The Indian strategic community cannot expect similar courtesies from the ‘new neighbours’ who have been added onto the MEA’s IOR Division. Will it then dilute the continuing gestures from the existing neighbours, or will the latter continue with past gestures of the kind? Would the Indian strategic community look askance if future leaders of Maldives and Sri Lanka, for instance, were to break the practice? It would be one thing if they were to choose an anti-India Pakistan or adversarial Sri Lanka for their first overseas stop-over, but still be an entirely different proposition if they were to go to a third nation within the region or elsewhere.
The Indian strategic community was upset when Afghan President Ashraff Ghani chose China for his first overseas destination in office. They were first upset that it was not India, but they were even more upset when it happened to be China. It was in the case of the Nepali leadership, too, where however they acquiesced to the common ‘leftist’ ideology – yet, the rancour remained.
The reverse is truer in the case of Indian Prime Ministers’ choice of their first overseas destination in power. They have invariably stuck to the neighbourhood, though there is more than one nation in South Asia for him or her to choose from. Yet, not has Sri Lanka, for instance, been even in consideration, for full 25 years and more, no Indian Prime Minister – and there were many — after Rajiv Gandhi, in 1987, thought it necessary to visit Colombo on a bilateral even once, until incumbent Modi did in March 2015.
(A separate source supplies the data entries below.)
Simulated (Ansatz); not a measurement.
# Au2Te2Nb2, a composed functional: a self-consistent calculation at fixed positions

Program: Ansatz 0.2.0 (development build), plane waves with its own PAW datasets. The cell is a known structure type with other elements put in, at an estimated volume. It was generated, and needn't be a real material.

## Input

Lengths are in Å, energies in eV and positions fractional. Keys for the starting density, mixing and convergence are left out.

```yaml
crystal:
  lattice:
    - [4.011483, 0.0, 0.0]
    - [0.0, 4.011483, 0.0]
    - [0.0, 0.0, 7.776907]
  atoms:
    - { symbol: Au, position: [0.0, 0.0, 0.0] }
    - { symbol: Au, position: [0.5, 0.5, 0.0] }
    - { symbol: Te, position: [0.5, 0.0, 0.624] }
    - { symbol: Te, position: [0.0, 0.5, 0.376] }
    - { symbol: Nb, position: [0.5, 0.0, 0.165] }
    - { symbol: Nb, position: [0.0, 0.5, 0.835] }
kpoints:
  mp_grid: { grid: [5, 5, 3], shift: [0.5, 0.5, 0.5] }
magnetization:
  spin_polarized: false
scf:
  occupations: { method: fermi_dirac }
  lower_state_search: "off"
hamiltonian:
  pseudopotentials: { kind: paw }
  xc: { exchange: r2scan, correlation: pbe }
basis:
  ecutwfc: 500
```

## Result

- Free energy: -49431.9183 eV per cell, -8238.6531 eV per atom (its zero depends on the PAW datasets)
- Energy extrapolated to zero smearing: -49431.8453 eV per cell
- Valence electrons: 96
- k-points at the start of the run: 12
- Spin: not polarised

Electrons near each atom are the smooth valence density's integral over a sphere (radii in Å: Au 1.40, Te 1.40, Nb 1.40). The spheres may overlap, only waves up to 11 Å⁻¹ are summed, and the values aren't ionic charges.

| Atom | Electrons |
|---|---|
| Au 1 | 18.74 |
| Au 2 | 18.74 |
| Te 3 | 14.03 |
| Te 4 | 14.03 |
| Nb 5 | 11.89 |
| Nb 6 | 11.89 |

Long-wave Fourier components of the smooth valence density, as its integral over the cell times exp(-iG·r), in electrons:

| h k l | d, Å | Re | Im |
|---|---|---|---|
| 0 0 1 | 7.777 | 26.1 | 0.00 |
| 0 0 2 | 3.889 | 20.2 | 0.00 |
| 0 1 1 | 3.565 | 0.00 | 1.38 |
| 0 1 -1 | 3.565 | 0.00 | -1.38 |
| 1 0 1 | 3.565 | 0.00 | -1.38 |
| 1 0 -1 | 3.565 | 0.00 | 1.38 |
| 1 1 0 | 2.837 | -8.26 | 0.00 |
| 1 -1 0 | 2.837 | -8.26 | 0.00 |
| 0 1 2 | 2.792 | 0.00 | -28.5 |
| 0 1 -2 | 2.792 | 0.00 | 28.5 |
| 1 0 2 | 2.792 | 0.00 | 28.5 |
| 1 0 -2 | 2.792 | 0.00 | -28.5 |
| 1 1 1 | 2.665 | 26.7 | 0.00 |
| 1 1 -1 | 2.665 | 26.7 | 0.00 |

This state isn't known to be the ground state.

No member of the Indian strategic community had anything to say on it, other than parroting the official line that it was unwise for an Indian leader to visit Sri Lanka at the height of the ‘ethnic war’. The question would also remain if Modi too would have visited Sri Lanka as what was originally planned to be a four-nation, Indian Ocean neighbourhood visit (Maldives was dropped from the list) if there was no ‘regime-change’ in Colombo. Or, India has not done, nor has Indian strategic community, said anything to erase such impressions and perceptions in Colombo.
Decision-makers
Unlike nations like Nepal and even the democratic monarchy of Bhutan, Sri Lanka, along with Maldives, have evolved a governmental system, where the topman decides – though after hearing out his aides and advisors. It’s like the Nehruvian era in the past and the continuing ‘Modi magic’ in India. It has been true of Maldives, where the 20-long-year Ibrahim Nasir regime followed by 30 years of President Maumoon Abdul Gayoom, institutionalised the governmental apparatus. In the case of Sri Lanka and Maldives, size too matter, though both, unlike the erstwhile Nepalese monarchy, now are democracies in their own right.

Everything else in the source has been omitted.